How do I use substitution to solve the system? Please help Addition and equal key is not working . It's asking for x equals and y equals.
-5x plus 2y equal 16
y equal 2x plus 7
-5x +2y = 16 eq'n 1
y = 2x + 7 eq'n 2
sol'n
sub eq'n2 to eq'n 1
-5x + 2(2x +7) = 16
-5x + 4y +14 = 16
-x = -14+16
x = -2 ---> sun to eq'n 2
y = 2(-2)+7
y = 3
-5x + 2y = 16
y = 2x + 7
To do substitution, choose an equation and from that equation, choose a variable and express it in terms of the other. Then substitute that expression to the other equation.
Here, let's choose the second equation.
y = 2x + 7
Then let's choose the variable, y. It's already expressed in terms of the other variable, x.
y = 2x + 7
Then substitute it to the other equation:
-5x + 2y = 16
-5x + 2(2x + 7) = 16
-5x + 4x + 14 = 16
-x + 14 = 16
-x = 16 - 14
x = -2
Now that you have a value for x, substitute it to either equation and solve for y.
To use substitution to solve the system, follow these steps:
1. Solve one of the equations for one variable in terms of the other variable (choose whichever equation seems easier).
For example, in the second equation, rewrite it as y = 2x + 7.
2. Substitute the expression obtained in step 1 into the other equation. This will create a new equation with only one variable.
Using the first equation: -5x + 2(2x + 7) = 16.
3. Simplify and solve the new equation.
Simplifying the equation gives: -5x + 4x + 14 = 16.
Combining like terms: -x + 14 = 16.
Subtracting 14 from both sides gives: -x = 2.

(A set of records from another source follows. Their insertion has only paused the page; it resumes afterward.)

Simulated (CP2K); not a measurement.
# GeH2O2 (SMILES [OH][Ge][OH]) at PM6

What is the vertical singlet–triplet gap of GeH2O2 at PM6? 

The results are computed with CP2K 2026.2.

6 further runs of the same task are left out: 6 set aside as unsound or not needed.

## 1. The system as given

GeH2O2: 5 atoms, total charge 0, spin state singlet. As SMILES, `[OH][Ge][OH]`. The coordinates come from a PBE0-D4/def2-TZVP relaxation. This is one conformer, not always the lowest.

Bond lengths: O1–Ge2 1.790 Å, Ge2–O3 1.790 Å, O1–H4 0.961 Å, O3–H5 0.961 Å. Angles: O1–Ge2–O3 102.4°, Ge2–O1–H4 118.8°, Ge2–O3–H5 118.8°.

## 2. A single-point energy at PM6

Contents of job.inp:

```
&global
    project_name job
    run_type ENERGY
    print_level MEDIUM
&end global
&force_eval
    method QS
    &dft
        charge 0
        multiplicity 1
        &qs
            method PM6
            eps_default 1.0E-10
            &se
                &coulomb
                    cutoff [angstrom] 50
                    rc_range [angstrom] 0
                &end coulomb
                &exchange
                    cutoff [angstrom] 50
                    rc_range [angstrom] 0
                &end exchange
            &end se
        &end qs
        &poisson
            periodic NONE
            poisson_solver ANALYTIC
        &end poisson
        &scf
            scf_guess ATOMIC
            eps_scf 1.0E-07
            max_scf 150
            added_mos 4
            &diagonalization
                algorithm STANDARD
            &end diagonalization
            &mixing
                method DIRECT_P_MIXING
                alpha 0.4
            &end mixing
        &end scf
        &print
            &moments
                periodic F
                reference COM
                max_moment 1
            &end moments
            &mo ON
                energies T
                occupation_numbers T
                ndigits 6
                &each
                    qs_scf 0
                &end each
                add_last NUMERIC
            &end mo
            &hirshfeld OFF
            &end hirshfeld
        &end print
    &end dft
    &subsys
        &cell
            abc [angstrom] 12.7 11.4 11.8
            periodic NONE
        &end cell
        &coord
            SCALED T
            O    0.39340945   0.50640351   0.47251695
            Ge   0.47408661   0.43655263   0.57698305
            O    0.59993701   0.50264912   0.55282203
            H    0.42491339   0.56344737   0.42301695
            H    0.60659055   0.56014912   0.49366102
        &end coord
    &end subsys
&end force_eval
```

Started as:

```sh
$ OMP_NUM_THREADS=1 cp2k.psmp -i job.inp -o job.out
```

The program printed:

Multiplying both sides by -1 gives: x = -2.
4. Substitute the value of x found in step 3 back into one of the original equations to solve for the other variable.
Using the second equation: y = 2(-2) + 7.
Simplifying: y = -4 + 7.
Therefore, y = 3.
So, the solution to the system of equations is x = -2 and y = 3.